• Stellantis has announced they’re ‘resetting’ their business.
  • Company is dialing back on EVs and embracing choice.
  • Expects to lose up to $24.8 billion in second half of 2025.

Following the ouster of Carlos Tavares, Stellantis has been making big changes. As part of the shakeup, the company killed plug-in hybrids in North America and axed the fully electric Ram 1500 REV. Ram also brought back the 5.7-liter Hemi V8 and the supercharged 6.2-liter V8 in the TRX.

These are notable developments and they’re costing Stellantis a fortune. In particular, the automaker announced a $26.2 (€22.2) billion charge that is primarily related to their shift towards “freedom of choice.” This effectively means consumers can choose the powertrain of their liking as the company will offer internal combustion engines, hybrids, and EVs.

More: Stellantis Quietly Kills Its Plug-In Hybrids In America

The revelation was part of a larger announcement, where the company revealed a “reset of its business.” We’ll learn more during Stellantis’ Investor Day event on May 21, but the automaker is dialing back on EVs as the “pace … needs to be governed by demand rather than command.”

 Stellantis’ Big Bet On EVs Was A $20 Billion Mistake

CEO Antonio Filosa said, “The reset we have announced today is part of the decisive process we started in 2025, to once again make our customers and their preferences our guiding star.” He added the massive charges “largely reflect the cost of over-estimating the pace of the energy transition that distanced us from many car buyers’ real-world needs, means and desires.”

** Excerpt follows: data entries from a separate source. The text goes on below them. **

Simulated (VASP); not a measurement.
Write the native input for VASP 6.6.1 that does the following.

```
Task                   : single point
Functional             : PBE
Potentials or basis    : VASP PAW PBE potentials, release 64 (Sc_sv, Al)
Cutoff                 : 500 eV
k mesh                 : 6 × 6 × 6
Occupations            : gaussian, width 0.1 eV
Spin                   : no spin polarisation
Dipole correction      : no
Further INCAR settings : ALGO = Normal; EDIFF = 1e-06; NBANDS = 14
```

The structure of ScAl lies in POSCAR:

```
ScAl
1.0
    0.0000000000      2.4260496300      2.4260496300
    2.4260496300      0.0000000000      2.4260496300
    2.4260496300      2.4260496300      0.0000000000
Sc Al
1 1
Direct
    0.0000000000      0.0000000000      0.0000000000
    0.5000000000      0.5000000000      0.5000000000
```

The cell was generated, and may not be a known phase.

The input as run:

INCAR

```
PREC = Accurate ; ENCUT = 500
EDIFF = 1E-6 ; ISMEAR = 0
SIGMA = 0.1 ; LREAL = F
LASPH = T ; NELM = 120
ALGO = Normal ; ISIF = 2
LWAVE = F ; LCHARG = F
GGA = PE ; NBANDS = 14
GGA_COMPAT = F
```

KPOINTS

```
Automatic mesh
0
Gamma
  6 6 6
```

Filosa also slammed his predecessor as he noted the “impact of previous poor operational execution, the effects of which are being progressively addressed by our new team.”

Breaking Down The Numbers

 Stellantis’ Big Bet On EVs Was A $20 Billion Mistake

Stellantis said $17.4 (€14.7) billion was due to re-aligning product plans with customer preferences and new emission regulations in the United States. It also reflects “significantly reduced expectations for BEV products.” Speaking of which, the company is writing off $3.4 (€2.9) billion related to cancelled projects.

Stellantis is also taking a $2.5 (€2.1) billion hit to “resize” their EV supply chain, while $6.4 (€5.4) billion is from other changes in the company’s operations such as workforce reductions in Europe.

For the second half of 2025, the company expects revenues of $92.2 – $94.6 (€78 – €80) billion. While that sounds pretty good, the company is expecting a net loss of $22.4 – $24.8 (€19 – €21) billion.

 Stellantis’ Big Bet On EVs Was A $20 Billion Mistake

That’s a jaw dropping figure and Stellantis is responding by eliminating the annual dividend for 2026. The company’s board also authorized issuing up to $5.9 (€5) billion in bonds.

Needless to say, investors were spooked and Stellantis stock tumbled a staggering 23.69% to close at $7.28 (€6.16) per share.

A Few Silver Linings

 Stellantis’ Big Bet On EVs Was A $20 Billion Mistake

Despite a lot of bad news, Stellantis revealed some positive developments including that second half consolidated shipments rose 11% to 2.8 million units. The company went on to note they saw growth in a number of key markets including North America, South America, Enlarged Europe, China, and the Middle East & Africa region.

The company is also addressing quality problems and this seems to be working. Stellantis said the “number of issues reported for vehicles in their first month of service decreased over 50% in North America, and over 30% in Enlarged Europe since the beginning of 2025.” The company chalked part of this early success up to improved methods and beefing up their engineering teams.

Furthermore, Stellantis is hoping a slew of new and updated products will drive sales. Key among them is the new Jeep Cherokee, Compass, and Recon as well as the facelifted Grand Cherokee and Grand Wagoneer. The Dodge Charger should also get a boost from a new twin-turbo inline-six, while the Hemi-powered Ram 1500 is already proving popular.